UN-PBAR Engagements

The 2025 UN Peacebuilding Architecture Review (PBAR) is a comprehensive review of the set of institutions, frameworks, and mechanisms established by the United Nations to support and promote peacebuilding efforts around the world. This review is part of a series of periodic reviews designed to take stock of the United Nations’ peacebuilding efforts, including evaluating the work of the Peacebuilding Commission (PBC), the Peacebuilding Fund (PBF), and the Peacebuilding Support Office (PBSO) in advancing these efforts. The review ensures that these mechanisms remain relevant, inclusive, and capable of addressing current peace and security challenges, strengthening the overall management of the UN Peacebuilding Architecture.

Since the PBC was established in 2005 by Resolution S/RES/1645, the UN has conducted periodic Peacebuilding Architecture Reviews. Previous reviews were conducted in 2010, 2015 and 2020. While the 2015 review introduced the concept of sustaining peace, the 2020 review reinforced its operationalisation across all UN activities and reaffirmed the need for a coherent, well-funded, and inclusive approach to peacebuilding. The 2025 review is expected to build on these findings, focusing on progress made, particularly at the field level (in terms of both impact and implementation), and the effectiveness of its impact in preventing and resolving conflict.
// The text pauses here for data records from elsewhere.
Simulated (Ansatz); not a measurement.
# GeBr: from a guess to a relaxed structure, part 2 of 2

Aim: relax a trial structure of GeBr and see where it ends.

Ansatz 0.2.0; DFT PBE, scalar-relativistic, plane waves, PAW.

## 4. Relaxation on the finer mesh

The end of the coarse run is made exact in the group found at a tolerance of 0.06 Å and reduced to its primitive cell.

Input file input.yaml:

Interpeace is proud to support the PBAR process in 2025, by convening with partner organisations several consultations worldwide. In early 2025, Interpeace convened the Geneva Consultations with the Geneva Peacebuilding Platform (GPP) and the Swiss Federal Department of Foreign Affairs (FDFA). Interpeace also participated in the Policy Meeting on European Civil Society Organisations’ input to the UN Peacebuilding Architecture Review 2025, which took place in Brussels. Additionally, Interpeace will support the engagement and contributions of CSOs (where possible in collaboration with both member states and/or diverse UN entities and agencies), in all the phases of the PBAR process by:

  1. Enabling CSOs to identify the key themes and issues embedded in the Pact for the Future that the upcoming PBAR must endeavour to address. This will include drawing from and potentially amending or supplementing the indicative list of priorities developed during the ImPACT Coalition meeting at the UN – Civil Society Conference in May 2024.
  2. Facilitating horizontal learning across countries and building a durable CSO peacebuilding community of practice that can feed into the PBAR process, but which will also endure beyond the 2025 PBAR exercise.
  3. Seeking the support and engagement of regionally diverse civil society networks to identify what steps can be taken to: 1) fortify systematic and institutionalised partnerships for peacebuilding between the UN, civil society, and member states, including formalising processes for more consistent, regular, and reciprocal collaboration between UN entities and civil society, and 2) foster greater parity between UN entities and CSOs as partners in dialogues as well as in practice.

This will be undertaken through regional consultations in Southeast Asia and Latin America as well as key informant interviews and a validation forum in New York. These engagements seek to bring discussions and policymaking at the international level, closer to regional contexts, territorial realities, and national circumstances. These consultations, aim to amplify new voices, empower peacebuilding CSOs, and integrate lessons learned at local, national, and regional levels into the 2025 PBAR process. Furthermore, they seek to demonstrate the importance of engaging civil society actors in UN processes, by reference to the specific contexts that shape the CSO-UN relationships and interactions at the country-specific and regional levels.